Today I report on two things I came across here at ISMP:

• The first is a talk by Russell Luke on Constraint qualifications for nonconvex feasibility problems. Luke treated the NP-hard problem of sparsest solutions of linear systems. In fact he did not tackle this problem but the problem to find an ${s}$-sparse solution of an ${m\times n}$ system of equations. He formulated this as a feasibility-problem (well, Heinz Bauschke was a collaborator) as follows: With the usual malpractice let us denote by ${\|x\|_0}$ the number of non-zero entries of ${x\in{\mathbb R}^n}$. Then the problem of finding an ${s}$-sparse solution to ${Ax=b}$ is:

$\displaystyle \text{Find}\ x\ \text{in}\ \{\|x\|_0\leq s\}\cap\{Ax=b\}.$

In other words: find a feasible point, i.e. a point which lies in the intersection of the two sets. Well, most often feasibility problems involve convex sets but here, the first one given by this “${0}$-norm” is definitely not convex. One of the simplest algorithms for the convex feasibility problem is to alternatingly project onto both sets. This algorithm dates back to von Neumann and has been analyzed in great detail. To make this method work for non-convex sets one only needs to know how to project onto both sets. For the case of the equality constraint ${Ax=b}$ one can use numerical linear algebra to obtain the projection. The non-convex constraint on the number of non-zero entries is in fact even easier: For ${x\in{\mathbb R}^n}$ the projection onto ${\{\|x\|_0\leq s\}}$ consists of just keeping the ${s}$ largest entries of ${x}$ while setting the others to zero (known as the “best ${s}$-term approximation”). However, the theory breaks down in the case of non-convex sets. Russell treated problem in several papers (have a look at his publication page) and in the talk he focused on the problem of constraint qualification, i.e. what kind of regularity has to be imposed on the intersection of the two sets. He could shows that (local) linear convergence of the algorithm (which is observed numerically) can indeed be justified theoretically. One point which is still open is the phenomenon that the method seems to be convergent regardless of the initialization and that (even more surprisingly) that the limit point seems to be independent of the starting point (and also seems to be robust with respect to overestimating the sparsity ${s}$). I wondered if his results are robust with respect to inexact projections. For larger problems the projection onto the equality constraint ${Ax=b}$ are computationally expensive. For example it would be interesting to see what happens if one approximates the projection with a truncated CG-iteration as Andreas, Marc and I did in our paper on subgradient methods for Basis Pursuit.

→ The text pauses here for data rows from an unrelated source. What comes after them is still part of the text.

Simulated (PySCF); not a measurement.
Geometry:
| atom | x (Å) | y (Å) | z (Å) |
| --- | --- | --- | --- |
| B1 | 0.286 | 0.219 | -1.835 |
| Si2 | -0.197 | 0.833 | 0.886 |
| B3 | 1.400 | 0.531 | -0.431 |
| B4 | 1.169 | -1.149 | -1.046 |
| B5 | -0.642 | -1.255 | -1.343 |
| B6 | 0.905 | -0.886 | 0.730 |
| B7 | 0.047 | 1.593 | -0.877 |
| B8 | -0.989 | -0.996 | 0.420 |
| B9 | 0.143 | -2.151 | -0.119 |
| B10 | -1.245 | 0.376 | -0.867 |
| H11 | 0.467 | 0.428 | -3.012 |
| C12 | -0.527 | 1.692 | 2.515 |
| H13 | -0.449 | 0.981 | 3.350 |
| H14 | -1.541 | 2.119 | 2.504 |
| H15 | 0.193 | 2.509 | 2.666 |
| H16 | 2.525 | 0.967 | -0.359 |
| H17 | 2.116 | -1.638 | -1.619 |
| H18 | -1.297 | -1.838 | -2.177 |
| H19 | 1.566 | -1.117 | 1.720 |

• Joel Tropp reported on his paper Sharp recovery bounds for convex deconvolution, with applications together with Michael McCoy. However, in his title he used demixing instead of deconvolution (which, I think, is more appropriate and leads to less confusion). With “demixing” they mean the following: Suppose you have two signals ${x_0}$ and ${y_0}$ of which you observe only the superposition of ${x_0}$ and a unitarily transformed ${y_0}$, i.e. for a unitary matrix ${U}$ you observe

$\displaystyle z_0 = x_0 + Uy_0.$

Of course, without further assumptions there is no way to recover ${x_0}$ and ${y_0}$ from the knowledge of ${z_0}$ and ${U}$. As one motivation he used the assumption that both ${x_0}$ and ${y_0}$ are sparse. After the big bang of compressed sensing nobody wonders that one turns to convex optimization with ${\ell^1}$-norms in the following manner:

$\displaystyle \min_{x,y} \|x\|_1 + \lambda\|y\|_1 \ \text{such that}\ x + Uy = z_0. \ \ \ \ \ (1)$

This looks a lot like sparse approximation: Eliminating ${x}$ one obtains the unconstraint problem \begin{equation*} \min_y \|z_0-Uy\|_1 + \lambda \|y\|_1. \end{equation*}

Phrased differently, this problem aims at finding an approximate sparse solution of ${Uy=z_0}$ such that the residual (could also say “noise”) ${z_0-Uy=x}$ is also sparse. This differs from the common Basis Pursuit Denoising (BPDN) by the structure function for the residual (which is the squared ${2}$-norm). This is due to the fact that in BPDN one usually assumes Gaussian noise which naturally lead to the squared ${2}$-norm. Well, one man’s noise is the other man’s signal, as we see here. Tropp and McCoy obtained very sharp thresholds on the sparsity of ${x_0}$ and ${y_0}$ which allow for exact recovery of both of them by solving (1). One thing which makes their analysis simpler is the following reformulation: The treated the related problem \begin{equation*} \min_{x,y} \|x\|_1 \text{such that} \|y\|_1\leq\alpha, x+Uy=z_0 \end{equation*} (which I would call this the Ivanov version of the Tikhonov-problem (1)). This allows for precise exploitation of prior knowledge by assuming that the number ${\alpha_0 = \|y_0\|_1}$ is known.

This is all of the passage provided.